Construction leaders have urged materials suppliers to provide clearer justification for ongoing and anticipated price increases, warning that a lack of transparency is making it increasingly difficult to manage costs and maintain trust across the supply chain.
In its latest update, the Construction Leadership Council’s Construction Material Supply Chain Group highlighted persistent concerns about how price rises are communicated, stating: “One of the key challenges across the supply chain remains the lack of detailed explanation accompanying price increases, making it difficult to justify and communicate these costs to clients.
“Clearer evidence and transparency would be welcomed, even if the increases themselves are not.”
The group pointed to continued geopolitical instability, particularly the war in the Middle East, as a factor likely to sustain upward pressure on prices for the foreseeable future. This comes despite relatively flat demand, with only concrete plain roof tiles currently identified as being in short supply.
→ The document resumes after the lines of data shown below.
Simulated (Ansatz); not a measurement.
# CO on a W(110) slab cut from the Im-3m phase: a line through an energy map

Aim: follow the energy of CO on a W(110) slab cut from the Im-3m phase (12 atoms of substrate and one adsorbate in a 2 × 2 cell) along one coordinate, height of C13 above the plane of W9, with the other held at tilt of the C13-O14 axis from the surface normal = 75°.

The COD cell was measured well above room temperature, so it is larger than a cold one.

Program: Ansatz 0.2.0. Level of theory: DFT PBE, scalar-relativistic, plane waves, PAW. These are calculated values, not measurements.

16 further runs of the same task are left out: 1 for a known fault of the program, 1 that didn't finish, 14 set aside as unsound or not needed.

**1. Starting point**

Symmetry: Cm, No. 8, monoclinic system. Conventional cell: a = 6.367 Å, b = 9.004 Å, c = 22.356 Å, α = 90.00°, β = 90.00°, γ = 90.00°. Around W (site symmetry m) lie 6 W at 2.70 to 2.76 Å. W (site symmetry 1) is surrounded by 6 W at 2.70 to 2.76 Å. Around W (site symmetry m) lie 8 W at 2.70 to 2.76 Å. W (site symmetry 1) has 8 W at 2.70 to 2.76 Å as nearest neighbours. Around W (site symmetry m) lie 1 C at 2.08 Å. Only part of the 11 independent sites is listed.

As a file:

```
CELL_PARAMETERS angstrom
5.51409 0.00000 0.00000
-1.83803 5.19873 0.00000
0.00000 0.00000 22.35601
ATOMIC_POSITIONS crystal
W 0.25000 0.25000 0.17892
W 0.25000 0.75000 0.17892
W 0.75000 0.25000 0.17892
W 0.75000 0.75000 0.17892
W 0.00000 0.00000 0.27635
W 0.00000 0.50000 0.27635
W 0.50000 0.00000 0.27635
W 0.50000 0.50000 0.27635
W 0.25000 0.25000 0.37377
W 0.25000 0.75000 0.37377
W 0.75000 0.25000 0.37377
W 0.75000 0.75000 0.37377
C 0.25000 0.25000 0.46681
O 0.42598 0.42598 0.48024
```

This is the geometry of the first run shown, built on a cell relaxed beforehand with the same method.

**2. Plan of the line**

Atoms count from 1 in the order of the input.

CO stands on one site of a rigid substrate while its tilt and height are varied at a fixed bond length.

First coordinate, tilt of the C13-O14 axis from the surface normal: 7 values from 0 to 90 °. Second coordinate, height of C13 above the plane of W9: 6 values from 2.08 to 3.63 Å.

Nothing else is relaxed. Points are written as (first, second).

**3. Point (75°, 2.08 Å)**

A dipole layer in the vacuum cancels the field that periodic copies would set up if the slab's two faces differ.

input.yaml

However, while acknowledging that some cost increases are unavoidable, the group suggested that not all rises are being adequately explained. It added: “While there is acceptance that price pressure is justified in some areas, particularly for energy-intensive products (e.g. steel, bricks, concrete, glass, insulation) and petrochemicals (e.g. adhesives, bitumen, PIR, and PVC pipe), increases in other product categories are considered difficult to attribute solely to underlying costs.
“There is no product category that has not shown signs of either current or forthcoming price increases, with pressure recently extending into bathrooms and kitchens, driven respectively by MDF costs for cabinetry and rising overseas logistics and global input costs.
“Increases in raw material costs for metals, including steel, brass, tungsten and copper, were already evident before the Middle East Conflict. Worryingly, further increases are expected, as some imported steel products are facing severe UK tariffs and quotas from 1 July.
“As costs are passed along the supply chain, profit margins are being squeezed at every level. We know, for example, that cost pressures are severely affecting roofing and other specialist subcontractors, who are trying to balance escalating material costs within existing 6-12 month fixed-price agreements, highlighting a significant pressure point within the supply chain.”
The warning underscores growing strain across the construction sector, where contractors and subcontractors alike are grappling with rising input costs while working within fixed contractual frameworks, leaving little room to absorb further increases without eroding already tight margins.